Brexit and other uncertainties are casting doubts on the European tech scene, but Europe is still doing good with an overall investment in the startups of $12B in 2016 and has some strong assets. At Station F, we want to meet its different components and what better way to do this than taking a European tour!

So here is a first and personal look (thru my eyes only!) on our closest neighbors and I would like to start with the “Grand Duché”, aka Lëtzebuerg, Luxembourg or Luxemburg ☺ .

Did you know the fund behind Skype and Wix is from Luxembourg?

The Luxembourg case is a fascinating one: how can a country of 600K inhabitants with 47% foreigners, stuck between France, Germany and Belgium compete against other European countries? Especially considering they want to improve Luxembourg’s image. Some famous European startups stories have undoubtedly closed ties with the Grand Duchy: Skype, the biggest European unicorn (still) was supported by Mangrove VC and other great companies are just born there like Doctena or Job Today to name a few.
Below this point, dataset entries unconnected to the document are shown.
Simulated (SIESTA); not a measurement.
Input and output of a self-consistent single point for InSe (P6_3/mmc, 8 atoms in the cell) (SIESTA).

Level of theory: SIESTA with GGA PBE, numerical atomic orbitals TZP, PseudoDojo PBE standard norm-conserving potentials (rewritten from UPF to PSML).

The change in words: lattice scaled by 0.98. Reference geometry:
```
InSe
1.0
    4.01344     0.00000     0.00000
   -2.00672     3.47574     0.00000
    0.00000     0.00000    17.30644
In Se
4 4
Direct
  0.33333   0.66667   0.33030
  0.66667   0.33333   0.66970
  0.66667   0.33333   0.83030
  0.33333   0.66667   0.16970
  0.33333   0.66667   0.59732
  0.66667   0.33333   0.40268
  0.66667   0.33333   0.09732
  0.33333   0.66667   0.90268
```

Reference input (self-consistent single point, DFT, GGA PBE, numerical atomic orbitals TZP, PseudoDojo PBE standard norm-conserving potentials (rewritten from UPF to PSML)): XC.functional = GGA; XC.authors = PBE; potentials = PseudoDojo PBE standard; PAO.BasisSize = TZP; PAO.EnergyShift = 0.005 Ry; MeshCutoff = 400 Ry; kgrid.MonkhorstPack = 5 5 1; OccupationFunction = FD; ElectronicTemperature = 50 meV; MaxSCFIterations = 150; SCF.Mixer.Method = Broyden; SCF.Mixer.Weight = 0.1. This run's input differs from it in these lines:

LUX’s main startup sectors: Fintech, IT and Space Mining

Beyond its well-known assets such as a stable business environment and political system, a huge GDP per capita (#2 WW) and multilingual workforce, Luxembourg is relying mostly on finance. Three main expertise domains derive from this: Fintech, IT and … Space Mining (yes you read that correctly):

  • Fintech: not surprising when you know that the financial sectors creates one third of Luxembourg’s GDP. FinTech startups can benefit from a unique environment and flourish from a market and human capital perspectives. Truly the case of Governance.io with formers finance exec from the Luxembourg financial place and benefiting now from such a high concentration of financial customers
  • IT: as a predominant financial place, Luxembourg has always been known for security and privacy and what else than datacenters to prove that? In a post-Snowden world and data sovereignty era (cf. Linkedin ban in Russia), having highly certified datacenters ones is key. Luxembourg is the European country with the highest density of Tier IV datacenters with a 99,995% SLA
  • Space Mining: the new gold rush on steroids of the 21st century? Luxembourg believes so with the launch last year of a €200M fund for R&D grants or equity purchase such as the €25M investment in Planetary Resources (backed by Larry Page) and a new legal framework to “ensure that private operators working in space can be confident about their rights to the resources they extract”
  • There are several growing initiatives with different startups hubs to support this new ecosystem such as Luxinnovation and its Fit 4 Start program, Technoport, Nyuko and the dedicated Fintech hub, Lux future lab from BNP.
Luxinnovation & Technoport are hosted in a former blast furnace plant, at Station F we love to see an old spot turned into a tech hub ☺

LUX’s challenge: human capital

Luxembourg benefits from a natural source of talents in the financial field, experts in finance being willing to move to the startup ecosystem at some point in their career. Yet the challenge remains: the local ecosystem lacks other types of talents. For the country, it is of course hard to compete with other European countries with computer science programs and business institutions in London, Munich, Paris or Lausanne. Luxembourg is trying to keep up, for instance with Webforce3 developer school hosted at Technoport.

Luxembourg on the startup map

Luxembourg is a an interesting case. If we should localize it on the startup map, here is where we’d put it:

  • Where old and new collide: it will be interesting to see how its traditional financial sector will be reshaped by FinTech startups, challenged in its current product offerings but also discovering hidden opportunities: reduction of infrastructural costs with blockchain solutions or crunching untapped data with advanced analytics
  • Where regulation and innovation meet: whether it is for datacenters with high-level certifications or for a new field, such as space mining, the country shows its ability to develop adaptive regulations that is also trying to take advantage of other country’s limited laws (such as the US one regarding space mining)
  • Where bets are taken: who knows how the asteroid mining industry will look like in a decade? This is an open question that the country is willing to address.